The U.S. Federal Reserve has within the past hour concluded its latest Federal Open Market Committee (FOMC) meeting, with a basically upbeat view of the domestic economy, which is a refreshing change from where it saw things several meetings ago, when the outlook seemed less hopeful.
Overall, the latest Fed release indicates that the FOMC sees the economy expanding moderately in the months to come. Specifically, it opines that labor market conditions have improved further; that the unemployment rate has fallen notably, but remains elevated; and that household spending and business fixed investment have continued to press higher. On the other hand, it also suggested that the housing market remains depressed, and that notwithstanding higher crude oil and gasoline prices of late that inflation remains largely subdued, with the long-term pricing expectations continuing to be relatively stable--as the lead bank would want.
The Fed, as it always does, indicated that its mandate is to seek a balance between maximum employment and price stability; the latter, it would seem, is now more easily achievable than the former. In all, the Committee reaffirmed that it expected to see moderate economic growth over the coming quarters and anticipates that the jobless rate will, as a result, gradually decline further. At the same time, strains in the global financial markets have eased, but that the recent uptick in oil and gasoline prices could pose some pricing problems in the short run.

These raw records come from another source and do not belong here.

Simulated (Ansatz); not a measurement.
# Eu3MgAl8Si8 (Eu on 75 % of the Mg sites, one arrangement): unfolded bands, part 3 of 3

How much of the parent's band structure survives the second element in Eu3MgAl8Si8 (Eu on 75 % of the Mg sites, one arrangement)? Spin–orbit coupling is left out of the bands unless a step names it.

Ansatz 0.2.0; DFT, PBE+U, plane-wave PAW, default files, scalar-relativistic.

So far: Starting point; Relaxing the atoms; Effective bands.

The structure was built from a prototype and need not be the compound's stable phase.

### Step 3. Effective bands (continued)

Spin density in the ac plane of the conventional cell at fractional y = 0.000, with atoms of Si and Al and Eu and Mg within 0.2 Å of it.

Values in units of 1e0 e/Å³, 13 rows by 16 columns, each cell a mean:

The Fed also maintained once again that it expects to keep the target range for the federal funds rate at between zero percent and just one-quarter of a percent through at least late 2014. At the same time, there were no new initiatives introduced by the FOMC to further invigorate the economy, which seems to be pushing forward without that extra aid quite nicely now. The lead bank, though, did hold out the possibility that it could shift course should the situation warrant. The vote on this stable policy was near unanimous, with just one dissenter, Fed Governor Jeffrey M. Lacker, noting that he “does not anticipate that economic conditions are likely to warrant exceptionally low levels of the federal funds rate through late 2014.”
Overall, it was a reassuring statement and one that would seem to be consistent with the somewhat better economic trends now in place across this country.
At the time of this report's posting, the author did not hold positions in any of the companies mentioned.